Sisolak and Holder discuss justice reform with activists

Steve Sisolak hosts a roundtable discussion about criminal justice reform Thursday. Former U.S. Attorney General Eric Holder also attended the event to endorse the gubernatorial candidate. Photo: Michael Lyle

Clark County Commissioner and gubernatorial candidate Steve Sisolak says he’s “willing to look at whatever the Legislature brings forward” to reform the cash bail system in Nevada, but stopped short of commiting to any specific reforms.

Sisolak made his remarks Thursday at a roundtable addressing criminal justice reform issues, where he was joined by former U.S. Attorney General Eric Holder, in Las Vegas to endorse Sisolak’s run for governor. He brought up extending “ban-the-box”– the box on employment applications asking prospective hires if they’ve been convicted of a crime — to the private sector, erasing misdemeanor marijuana convictions, and other reforms.

But the conversation consistently returned to curbing the justice system’s use of cash bail.

“It’s something I would certainly entertain on a minor offense that might be too severe,” Sisolak said.

California last week became the first state in the nation to scrap the cash bail system. California is “experimenting with their situation and we’re going to see how that goes,” Sisolak said.

Sisolak and Holder listened to local activists make their case for reform at the hourlong event.

“You can’t fix the system if you don’t know how it’s impacting people on the ground,” said Leslie Turner with PLAN Action’s Mass Liberation Project.

While sharing her experience being arrest for an unpaid traffic ticket, she brought up how her story isn’t uncommon. Being arrested and incarcerated for low-level traffic offenses can result in dire consequences, she said.

A woman in Mineral County died last year while jailed for driving with a suspended license. Her family has filed a wrongful death suit.

More often than not, Turner said, it is people of color and low-income communities who feel the brunt of policies.

“I think it’s important for people who are directly impacted to be leading this work and to be at the table when we’re having these conversations about any type of reform,” Turner said.

Minor violations can have particularly harsh results for immigrant communities, echoed Leo Murrieta, the director with Make the Road Nevada.

“The criminalization of traffic offenses puts immigrant families and immigrants in danger of deportation,” he added. “Have you put any thought into the decriminalization of traffic violations, so when people get parking tickets or speeding tickets they don’t end up in jail or on warrant and end up in detention because of their immigration status?”

Sisolak said he would work with the Legislature about decriminalization efforts. “When you’re talking about minor traffic offenses, you definitely got my ear,” he said.

A Nevada legislative panel has requested a bill that would decriminalize traffic citations and require courts to treat them instead as civil matters.
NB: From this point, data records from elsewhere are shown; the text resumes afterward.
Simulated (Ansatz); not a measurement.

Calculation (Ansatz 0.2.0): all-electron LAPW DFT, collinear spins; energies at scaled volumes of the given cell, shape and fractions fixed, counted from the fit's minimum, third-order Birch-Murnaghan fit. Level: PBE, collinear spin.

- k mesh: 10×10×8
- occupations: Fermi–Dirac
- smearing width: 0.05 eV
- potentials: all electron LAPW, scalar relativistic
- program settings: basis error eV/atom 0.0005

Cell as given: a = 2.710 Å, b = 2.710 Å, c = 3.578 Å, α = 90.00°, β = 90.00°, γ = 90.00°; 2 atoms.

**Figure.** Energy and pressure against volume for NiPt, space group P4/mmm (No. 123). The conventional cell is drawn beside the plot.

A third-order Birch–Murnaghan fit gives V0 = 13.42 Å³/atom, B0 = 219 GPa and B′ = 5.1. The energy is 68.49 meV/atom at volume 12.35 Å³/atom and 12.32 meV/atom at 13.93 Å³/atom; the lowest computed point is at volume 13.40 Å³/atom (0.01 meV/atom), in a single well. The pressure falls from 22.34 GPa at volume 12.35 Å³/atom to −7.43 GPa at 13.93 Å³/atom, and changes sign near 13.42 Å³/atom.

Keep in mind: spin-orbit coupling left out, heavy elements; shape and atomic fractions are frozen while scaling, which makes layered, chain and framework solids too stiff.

A number of issues were raised during the meeting, from more second chances for inmates leaving jail to how to better address hate crimes. But the discussion persistently came back to bail. One worry expressed was that lobbyists from the bail industry, combined with the influence of industry campaign contributions, would prevent lawmakers from trying to revamp the system.

“I don’t think the businesses are necessarily the priority,” Sisolak said. “The priority is the families and individuals being ripped apart as a result of the bail system. I cannot allow the profit motive to take precedence over the individual lives being taken advantage of.”

Holder dismissed the traditional “tough on crime” justice system narrative.

“There is no direct connection between high incarceration rates and public safety,” Holder said. “Putting in smart crime approaches, you see drops in incarceration rates.”

“It’s about being smart on crime,” he says. “You can keep people safe while having a fair criminal justice system.”

Michael Lyle
Michael Lyle (MJ to some) has been a journalist in Las Vegas for eight years.  He started his career at View Neighborhood News, the community edition of the Las Vegas Review-Journal. During his seven years with the R-J, he won several first place awards from the Nevada Press Association and was named its 2011 Journalist of Merit. He left the paper in 2017 and spent a year as a freelance journalist accumulating bylines anywhere from The Washington Post to Desert Companion. While he covers a range of topics from homelessness to the criminal justice system, he gravitates toward stories about race relations and LGBTQ issues. Born and mostly raised in Las Vegas, Lyle graduated from UNLV with a degree in Journalism and Media Studies. He is currently working on his master's in Communications through an online program at Syracuse University. In his spare time, Lyle cooks through Ina Garten recipes in hopes of one day becoming the successor to the Barefoot Contessa throne. When he isn’t cooking (or eating), he also enjoys reading, running and re-watching episodes of “Parks and Recreation.” He is also in the process of learning kickboxing.

2 COMMENTS

  1. Nobody was served except the criminals that Rob my truck and my apartment when I was locked up for a minor marijuana violation after having a license in other states for 10 years and not affording the expense of Nevada one
    How much did it cost to keep me for 40 days for a charge just to get me to settle with a fine
    Which I would’ve probably done anyway
    I continually asked for extra food and I weighed 106 pounds when I got out I am 5 foot nine

  2. “A number of issues were raised during the meeting, from more second chances for inmates leaving jail to how to better address hate crimes. But the discussion persistently came back to bail. One worry expressed was that lobbyists from the bail industry, combined with the influence of industry campaign contributions, would prevent lawmakers from trying to revamp the system.

    ‘I don’t think the businesses are necessarily the priority,’ Sisolak said. ‘The priority is the families and individuals being ripped apart as a result of the bail system. I cannot allow the profit motive to take precedence over the individual lives being taken advantage of.'”

    I mean, he SAYS this, but he’s already walked back his position pretty far from “I would definitely support getting rid of cash bail” (in the primary) to “I will look at whatever half-ass, not actually abolishing cash bail bill the Legislature gives me.” So it kind of seems like he is listening to the arguments ($$$) of the bail bond industry.